Hacker Newsnew | past | comments | ask | show | jobs | submitlogin

"Microsoft.... built a custom XML tool into its word processor in 2007... this was a tool for power users, and was only used by a small percentage of its user base."

I'm definitely confused by that statement and its link, because it implies the relevant tool is the disk format for every Office file, which has been described by an Excel program manager as "complicated enough to reduce a grown programmer to tears." https://www.joelonsoftware.com/2008/02/19/why-are-the-micros...



It's not referring to the XML formats.. it was a feature of Word specifically which allowed you to embed a user-defined xml schema in your Word document, and use XML data that fits the schema in your document.

See https://www.zdnet.com/article/custom-xml-the-key-to-patent-s...

(edit: grammar)


Ah, thanks for explaining.


> it implies the relevant tool is the disk format for every Office file

Does it imply that?

Another commenter has already pointed out why it's likely not the case.

But also, I don't think the article is well written. Partly because it doesn't clearly explain what the infringing tool was, or did, or how it operated. Also I'm pretty sure there's a typo in "ex part" instead of "ex parte". But another major issue is the following:

> $40 million of that judgment [against Microsoft] was imposed by the court as punishment for continually arguing that i4i was a patent troll even though it had an operating business in a manner that was “persistent, legally improper, and in direct violation of the Court's instructions.”

What?

Why would i4i operating in a manner that was persistent, improper and in violation of the court's instructions preclude it from also being a patent troll? It could do both?

Or is the "persistent..." descriptor meant to apply to Microsoft? That might make more sense, but the "even though" seems to be a comparison between two types of activity by one entity - namely i4i.

But then again, I might be reading "it had an operating business in a manner" wrong, because it feels ungrammatical to me. I might not be putting the emphasis in the right place, and that's what's causing me to misread the sentence?

The whole thing just feels confusing.


Thanks for reading. Sorry if this was confusing! Microsoft said that i4i was a patent troll despite the court repeatedly telling Microsoft to not do that. The judge referred to Microsoft's repeated ignoring of its instructions as "persistent" etc. i4i had an operating business; it wasn't a patent troll. That operating business is niche and small, but it is real. I have updated that sentence to make it clearer. Thanks for your feedback!


Depends on one's definition. I don't think "not having a real product/service" is the defining charateristic of "patent troll". Here's what Wikipedia says.

> attempts to enforce patent rights against accused infringers far beyond the patent's actual value or contribution to the prior art

> often do not manufacture products or supply services based upon the patents in question


No problem.

Looking back at it again now, I can see the intent of the original sentence where "it had an operating business" refers to i4i, but "in a manner that was..." refers to Microsoft. I didn't get the change of subject at that point.

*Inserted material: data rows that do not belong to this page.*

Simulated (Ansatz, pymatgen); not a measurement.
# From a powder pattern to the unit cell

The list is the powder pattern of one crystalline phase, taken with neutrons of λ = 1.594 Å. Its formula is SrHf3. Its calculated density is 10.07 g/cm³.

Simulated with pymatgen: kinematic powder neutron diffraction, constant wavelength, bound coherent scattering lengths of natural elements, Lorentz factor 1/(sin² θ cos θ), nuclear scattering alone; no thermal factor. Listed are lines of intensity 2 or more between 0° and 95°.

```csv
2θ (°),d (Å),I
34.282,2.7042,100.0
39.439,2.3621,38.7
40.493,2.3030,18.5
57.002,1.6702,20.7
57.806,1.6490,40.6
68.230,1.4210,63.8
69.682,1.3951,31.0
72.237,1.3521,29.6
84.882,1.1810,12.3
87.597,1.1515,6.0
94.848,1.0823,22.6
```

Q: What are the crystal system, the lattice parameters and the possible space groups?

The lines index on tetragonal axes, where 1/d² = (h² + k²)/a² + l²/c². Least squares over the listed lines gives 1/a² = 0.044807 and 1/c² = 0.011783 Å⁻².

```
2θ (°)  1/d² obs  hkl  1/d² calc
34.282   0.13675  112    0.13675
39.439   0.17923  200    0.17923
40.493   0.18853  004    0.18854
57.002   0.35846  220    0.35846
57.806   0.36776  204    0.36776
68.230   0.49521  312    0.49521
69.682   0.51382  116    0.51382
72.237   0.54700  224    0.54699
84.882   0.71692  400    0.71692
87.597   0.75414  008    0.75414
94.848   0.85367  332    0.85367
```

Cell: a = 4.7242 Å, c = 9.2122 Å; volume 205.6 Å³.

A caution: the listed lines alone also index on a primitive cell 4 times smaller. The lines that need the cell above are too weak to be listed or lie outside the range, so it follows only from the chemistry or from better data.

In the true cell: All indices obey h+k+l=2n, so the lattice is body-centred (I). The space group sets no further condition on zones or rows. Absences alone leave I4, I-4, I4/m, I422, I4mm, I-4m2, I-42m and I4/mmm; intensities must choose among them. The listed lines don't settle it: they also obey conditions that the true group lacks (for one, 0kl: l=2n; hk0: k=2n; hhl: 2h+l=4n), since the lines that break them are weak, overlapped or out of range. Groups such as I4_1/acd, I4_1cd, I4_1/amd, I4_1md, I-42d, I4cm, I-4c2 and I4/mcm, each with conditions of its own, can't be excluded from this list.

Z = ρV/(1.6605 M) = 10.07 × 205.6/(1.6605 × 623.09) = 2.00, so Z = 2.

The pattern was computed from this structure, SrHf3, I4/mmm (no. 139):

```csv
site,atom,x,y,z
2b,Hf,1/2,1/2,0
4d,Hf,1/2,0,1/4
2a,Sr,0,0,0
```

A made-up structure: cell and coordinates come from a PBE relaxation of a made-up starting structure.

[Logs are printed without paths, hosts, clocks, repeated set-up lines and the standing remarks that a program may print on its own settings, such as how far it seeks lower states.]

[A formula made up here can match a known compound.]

Maybe an additional comma would have been all that I needed to figure it out: "even though it had an operating business, in a manner that was..."


The article says the feature has been removed; if it was the disk format:

1) it has never been removed, afaik Word still uses OOXML, so Word would keep being infringing

2) LibreOffice would probably be infringing too, as ODF is also XML based

So... it has to be some other form of XML tool and not the file format.

As for Joel's comment, IIRC he was an Excel PM before OOXML; in any case his blog post refer to the binary format that precedes OOXML. I'm pretty sure OOXML is equally if not even more complicated, as the product themselves are way more complicated than they appear, but the fact is that he was talking about a different thing.

Edit: as many users pointed out, it's not the file format itself, but the ability to add arbitrary attributes/elements to the file format XML as additional data.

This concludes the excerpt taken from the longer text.